This function computes rolling sums over a specified window for selected columns in a Comex (Brazilian trade) dataset. It operates on columns that start with the specified prefixes.
Usage
comex_roll(
data,
x = c("qt_stat", "kg_net", "fob_", "freight_", "insurance_", "cif_"),
k = 12
)
Arguments
- data
A data frame or tibble containing Comex data, with a
date
column.- x
A character vector specifying the prefixes of the column names for which to calculate rolling sums. Defaults to
c('qt_stat', 'kg_net', 'fob_', 'freight_', 'insurance_', 'cif_')
, which captures common columns related to quantities, weights, and various costs.- k
An integer specifying the window size (in months) for the rolling sum calculation. Defaults to 12.
Value
A modified version of the input data
, with new columns added for each selected column.
The new column names are of the format 'original_col_name_k', where k
is the window size.
These new columns contain the rolling sums for the corresponding original columns. Rows with
incomplete windows (less than k
months of data) will have NA values in the new columns.
Details
This function uses the slider
package's slide_index_dbl
function to efficiently calculate rolling sums.
The rolling sum for each date is calculated by summing the values from the current date up to k-1
months prior.
Since the .complete
argument in slide_index_dbl
is set to TRUE
, the function will only calculate rolling sums
for dates where there are at least k
months of prior data available. Rows with incomplete windows will have NA
values.
Examples
#' # Create sample Comex data
set.seed(123)
library(lubridate)
#>
#> Attaching package: ‘lubridate’
#> The following objects are masked from ‘package:base’:
#>
#> date, intersect, setdiff, union
library(dplyr)
#>
#> Attaching package: ‘dplyr’
#> The following objects are masked from ‘package:stats’:
#>
#> filter, lag
#> The following objects are masked from ‘package:base’:
#>
#> intersect, setdiff, setequal, union
comex_data <- tibble::tibble(
date = rep(seq(from = ymd('2023-01-01'), to = ymd('2023-12-01'), by = 'month'), each=2),
direction=rep(c("imp", "exp"), 12),
qt_stat = rpois(24, lambda = 100),
fob_usd = runif(24, min = 500, max = 2000)
)
# Example usage with default prefixes and window size of 12 months, grouped by direction:
rolled_data <- comex_data%>%group_by(direction)%>%comex_roll()
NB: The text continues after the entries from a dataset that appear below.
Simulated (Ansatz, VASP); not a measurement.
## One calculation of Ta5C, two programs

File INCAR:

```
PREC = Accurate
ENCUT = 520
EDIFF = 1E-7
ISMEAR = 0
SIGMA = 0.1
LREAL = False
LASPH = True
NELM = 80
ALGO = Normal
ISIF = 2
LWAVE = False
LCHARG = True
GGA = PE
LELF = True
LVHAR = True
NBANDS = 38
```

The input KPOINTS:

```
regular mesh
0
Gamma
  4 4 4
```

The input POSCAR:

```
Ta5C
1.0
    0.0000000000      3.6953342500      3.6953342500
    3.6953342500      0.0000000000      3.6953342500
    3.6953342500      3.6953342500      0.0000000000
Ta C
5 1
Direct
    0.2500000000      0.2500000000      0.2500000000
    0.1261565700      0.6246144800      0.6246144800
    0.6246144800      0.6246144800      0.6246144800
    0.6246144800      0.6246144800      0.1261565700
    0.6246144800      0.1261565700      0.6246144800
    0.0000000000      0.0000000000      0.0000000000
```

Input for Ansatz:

# Calculate 2-month rolling sums for columns starting with 'qt_' and 'fob_', grouped by direction:
rolled_data <- comex_roll(comex_data%>%group_by(direction), x = c('qt_', 'fob_'), k = 2)
rolled_data%>%arrange(direction, date)%>%filter(date<="2023-03-01")
#> # A tibble: 6 × 6
#> # Groups: direction [2]
#> date direction qt_stat fob_usd qt_stat_2 fob_usd_2
#> <date> <chr> <int> <dbl> <dbl> <dbl>
#> 1 2023-01-01 exp 111 1498. NA NA
#> 2 2023-02-01 exp 101 1076. 212 2574.
#> 3 2023-03-01 exp 104 1722. 205 2798.
#> 4 2023-01-01 imp 94 1062. NA NA
#> 5 2023-02-01 imp 83 642. 177 1704.
#> 6 2023-03-01 imp 117 912. 200 1554.